A year ago I've completed my first "scientific" paper. I presented it in a local conference for junior researches. It actually didn't have much effect: as far as I understood no one at the conference was into the subject (ah, no, I'm wrong, there was one guy who developed boost::build). I wanted to fix it (since it contained minor bugs) for a very long time. But since I haven't done it, then, I suppose, I will never manage to fix it.

So here it is. A pdf text is available online freely, and there's even a ppt presentation.

Small abstract: it aims to describe why C++ libraries may lose binary compatibility. It also analyzes if certain compatibility restrictions may be relinquished if the user of the library is only allowed to use a subset of C++ by library's specifications. No one did such analysis before.

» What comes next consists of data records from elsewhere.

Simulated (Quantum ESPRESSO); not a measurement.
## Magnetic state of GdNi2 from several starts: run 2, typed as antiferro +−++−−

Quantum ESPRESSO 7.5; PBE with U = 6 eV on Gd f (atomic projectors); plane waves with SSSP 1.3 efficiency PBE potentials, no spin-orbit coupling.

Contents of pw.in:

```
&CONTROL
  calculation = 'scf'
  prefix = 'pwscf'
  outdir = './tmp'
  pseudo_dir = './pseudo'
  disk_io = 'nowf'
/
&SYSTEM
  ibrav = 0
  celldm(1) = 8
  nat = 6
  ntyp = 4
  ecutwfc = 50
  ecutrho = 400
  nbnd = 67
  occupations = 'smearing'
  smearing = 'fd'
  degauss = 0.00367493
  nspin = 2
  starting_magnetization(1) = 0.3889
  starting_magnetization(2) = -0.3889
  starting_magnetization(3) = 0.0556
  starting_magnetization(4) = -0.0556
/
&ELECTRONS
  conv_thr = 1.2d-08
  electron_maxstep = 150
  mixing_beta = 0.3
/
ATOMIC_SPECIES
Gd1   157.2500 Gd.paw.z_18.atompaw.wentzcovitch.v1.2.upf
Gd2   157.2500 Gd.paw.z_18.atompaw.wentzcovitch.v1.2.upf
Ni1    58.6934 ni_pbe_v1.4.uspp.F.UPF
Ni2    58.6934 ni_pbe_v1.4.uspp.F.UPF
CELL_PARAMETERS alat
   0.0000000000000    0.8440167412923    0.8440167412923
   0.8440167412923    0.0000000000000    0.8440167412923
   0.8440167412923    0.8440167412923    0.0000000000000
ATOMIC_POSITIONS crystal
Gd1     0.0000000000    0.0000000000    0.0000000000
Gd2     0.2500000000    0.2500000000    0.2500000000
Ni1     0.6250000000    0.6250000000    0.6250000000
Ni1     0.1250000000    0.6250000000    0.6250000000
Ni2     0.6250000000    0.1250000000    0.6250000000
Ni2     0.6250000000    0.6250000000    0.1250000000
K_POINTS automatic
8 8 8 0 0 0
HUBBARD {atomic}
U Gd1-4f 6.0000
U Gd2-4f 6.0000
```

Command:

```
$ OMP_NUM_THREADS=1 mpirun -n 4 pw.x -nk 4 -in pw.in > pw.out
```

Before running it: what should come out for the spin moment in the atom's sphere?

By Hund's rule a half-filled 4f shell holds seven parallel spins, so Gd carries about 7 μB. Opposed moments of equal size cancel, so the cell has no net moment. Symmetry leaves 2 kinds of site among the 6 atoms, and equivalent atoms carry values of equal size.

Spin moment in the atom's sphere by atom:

The paper is also a somewhat successful attempt to analyze C++ with scientific method. It appeared that this language is not eligible for such analysis, since it's just too huge. But anyway this is the most complete--and thus the most useless--compatibility guide. It was quoted by GCC folks in their manual, but that's an only known reference; and I have no idea how they found my article.

The developer of ABI Compliance Checker used the knowledge gained during this study, and this checker happens to be a working tool. This proves that my studies haven't been useless or erroneous.

Well, on this weekend I'm committing another article to a conference; and I hope it will be less useless to the world. Wish me luck.